Britain is booming! At least, that’s what George Osborne would have us believe. Casual observers could be forgiven for thinking that the UK economy has indeed entered into a robust recovery from the deep collapse of 2008-2009 and the tediously long stagnation that followed. The UK chancellor says the country’s growth is now the envy of Europe and the US. He immodestly attributes this to his austerity policies.
But, to paraphrase Winston Churchill, this 0.8% quarterly growth is not the end, not even the beginning of the end, nor even the end of the beginning.
To be specific, the media missed the recovery by four years. It began in mid-2009 and continued unabated until coalition policies killed it off in the second half of 2010.
Are we rich again yet?
The 3% year-on-year growth for the first quarter of 2014 may impress some. It shouldn’t. Even if sustained throughout the whole year it would represent a slow and delayed recovery by any measure, especially compared to previous UK recessions.

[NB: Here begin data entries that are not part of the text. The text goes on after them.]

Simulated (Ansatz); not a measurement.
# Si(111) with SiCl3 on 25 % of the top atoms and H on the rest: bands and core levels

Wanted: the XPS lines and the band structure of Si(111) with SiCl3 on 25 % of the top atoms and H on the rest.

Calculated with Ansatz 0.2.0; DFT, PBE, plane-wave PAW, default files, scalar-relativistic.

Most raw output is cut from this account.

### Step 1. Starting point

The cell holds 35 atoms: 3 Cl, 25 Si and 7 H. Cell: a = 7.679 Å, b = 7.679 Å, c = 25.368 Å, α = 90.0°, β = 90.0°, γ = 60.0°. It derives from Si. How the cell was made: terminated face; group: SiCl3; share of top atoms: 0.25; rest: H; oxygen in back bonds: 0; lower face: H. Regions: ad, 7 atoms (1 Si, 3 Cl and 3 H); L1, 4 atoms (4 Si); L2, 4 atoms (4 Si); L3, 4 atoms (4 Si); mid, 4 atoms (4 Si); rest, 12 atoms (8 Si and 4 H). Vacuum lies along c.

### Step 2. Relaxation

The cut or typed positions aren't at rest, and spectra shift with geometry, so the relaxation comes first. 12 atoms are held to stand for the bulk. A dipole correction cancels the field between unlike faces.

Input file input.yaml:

Check out the following graph, reproduced from the ONS’ publication Economic Review from July 2013. My only change from the original is to set the pre-recession peak value of GDP at zero rather than 100. As a result every subsequent point on the diagram shows whether GDP is above or below the pre-recession peak.
Recoveries, past and present
After the 1990 recession, for instance, it took around three years (twelve quarters) for the economy to reach the same level of output. The 1973 recession regained its pre-recession peak after 14 quarters, and the 1979 recession after 17 quarters.
What about the current recession? In mid-2013, after 19 quarters (three months shy of 5 years), we remained 4% below the 2008 peak. Now, 22 quarters have passed and still the economy remains below its peak. Compared to recoveries from other UK recessions, the economy has stagnated under the chancellor’s policies.
Osborne and his defenders allege that the UK recovery may look weak, but it is strong compared to what is happening in other countries, especially those in Europe. But this argument is refuted by data published in the the same ONS Economic Review.
Four recoveries and a fail
This chart makes embarrassing reading for the government. One country suffered a recession deeper than the UK (Japan), and another almost as deep (Germany). Japanese GDP is now more than 2% above the beginning of 2008, and Germany’s is 3% above. America’s economy has recovered to 4% above 2008.
For France the story could be titled, “creeping along the ceiling”. Following a relatively shallow recession, France’s GDP stagnated for two years at just below the 2008 peak, until the second half of last year. That rather pathetic performance looks good compared to the UK, still below where it was at the beginning of 2008.
Osborne calls this anaemic performance a “strong recovery”, and the media repeats his misrepresentation of reality. Yet you need be neither an opponent of the government nor an economist to recognise that calling recent economic performance impressive is nonsense. You need only read what government agencies report about the economy.
Slow and delayed as it may be, can Osborne claim that his policies at long last stimulated the economy out of stagnation?
The answer is no. To demonstrate government policy has caused economic growth – rather than that one simply came after the other – requires specifying the mechanism by which policy leads to growth, and specifying it before growth occurs. The chancellor specified his mechanism – the favourable impact of deficit reduction policies on interest rates and private sector “confidence”.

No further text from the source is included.